Writing about nature never stands still - and in this age of climate crisis and habitat loss, the genre ranges from astonishing lyricism to ruminations on agribusiness.
Super natural: the rise of the new nature writing
Every other chapter or so in Gerald Durrell’s autobiographical animal collecting stories (I’m thinking of The Bafut Beagles, Three Singles to Adventure or The Drunken Forest), our hero steps into the jungle “to answer the call of nature”. When I was 7, and Durrell certainly was my hero, I thought this meant he was somehow talking back to the wild: uttering words in atonement for his trapping and caging of it, and then deepening the meaning of his capers by communing with both bush and bushbabies, and finding commensurate things to say to the great green throb of life. It was quite a while before I realised what he was actually doing.
Something of my 7-year-old confusion lingers in my adult mind as I look along my bookshelves. Nature writing might be my thing but I am uncertain how best to think of it or how even to house it. I have books of poetry next to field guides, science next to dream-texts, travel literature alongside autobiographies. I am a chaotic librarian and a poor carpenter but it isn’t only that. Nature Writing is not simple to define any longer and my books are announcing this.

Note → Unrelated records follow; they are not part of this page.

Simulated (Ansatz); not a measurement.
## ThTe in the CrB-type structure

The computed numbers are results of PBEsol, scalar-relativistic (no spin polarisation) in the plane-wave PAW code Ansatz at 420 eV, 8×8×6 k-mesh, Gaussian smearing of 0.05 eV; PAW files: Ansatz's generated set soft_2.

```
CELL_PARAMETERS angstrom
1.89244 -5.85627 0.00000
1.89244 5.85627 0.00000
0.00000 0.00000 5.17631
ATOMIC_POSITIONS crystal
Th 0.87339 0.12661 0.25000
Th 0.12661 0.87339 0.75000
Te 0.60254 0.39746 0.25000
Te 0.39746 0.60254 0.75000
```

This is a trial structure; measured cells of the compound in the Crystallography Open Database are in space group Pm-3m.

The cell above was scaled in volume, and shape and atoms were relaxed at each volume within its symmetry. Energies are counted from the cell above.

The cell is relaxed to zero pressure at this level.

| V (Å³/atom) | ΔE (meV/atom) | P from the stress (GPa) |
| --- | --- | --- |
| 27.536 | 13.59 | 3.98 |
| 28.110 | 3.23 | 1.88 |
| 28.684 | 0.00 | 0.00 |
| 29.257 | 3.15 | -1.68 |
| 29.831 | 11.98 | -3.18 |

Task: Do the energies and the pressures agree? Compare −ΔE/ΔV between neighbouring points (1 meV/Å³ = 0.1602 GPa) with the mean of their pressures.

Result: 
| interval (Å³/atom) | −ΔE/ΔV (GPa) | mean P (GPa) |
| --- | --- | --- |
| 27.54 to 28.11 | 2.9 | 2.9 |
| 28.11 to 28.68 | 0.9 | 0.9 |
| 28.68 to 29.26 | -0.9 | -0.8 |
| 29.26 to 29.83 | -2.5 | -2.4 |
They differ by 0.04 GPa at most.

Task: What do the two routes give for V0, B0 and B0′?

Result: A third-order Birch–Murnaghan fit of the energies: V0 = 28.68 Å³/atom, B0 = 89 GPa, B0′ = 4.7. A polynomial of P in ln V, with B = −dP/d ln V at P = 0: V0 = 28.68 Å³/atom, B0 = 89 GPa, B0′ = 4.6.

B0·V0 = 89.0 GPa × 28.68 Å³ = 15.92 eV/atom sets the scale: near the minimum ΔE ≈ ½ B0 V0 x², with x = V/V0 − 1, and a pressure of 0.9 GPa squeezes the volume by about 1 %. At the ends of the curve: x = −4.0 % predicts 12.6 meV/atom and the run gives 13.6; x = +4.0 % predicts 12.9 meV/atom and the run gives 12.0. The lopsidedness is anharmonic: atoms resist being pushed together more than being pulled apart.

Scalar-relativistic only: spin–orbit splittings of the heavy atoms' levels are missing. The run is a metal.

Until relatively recently, things were clearer; the British branch of nature writing was mostly about the countryside, its landscape and creatures; it was non-fiction, non-scientific prose characterised by close attention to living things that were known and often loved by its writers. It almost always felt as if it had come from the pre- or barely industrial past and, with rare exceptions, nature writing was nice writing and it walked – stout shoes and knapsack – a thin green lane between hedges of science on one side and a wild wood of poetry on the other. It was different from either, though fed by both, and it bled palely back into each. It developed through letters (for example, Gilbert White), diaries (Francis Kilvert), essays (Edward Thomas) and journalism (W?H Hudson). These writers, the old nature writers, gather equably, ecumenically, on my shelves. But they are outnumbered these days.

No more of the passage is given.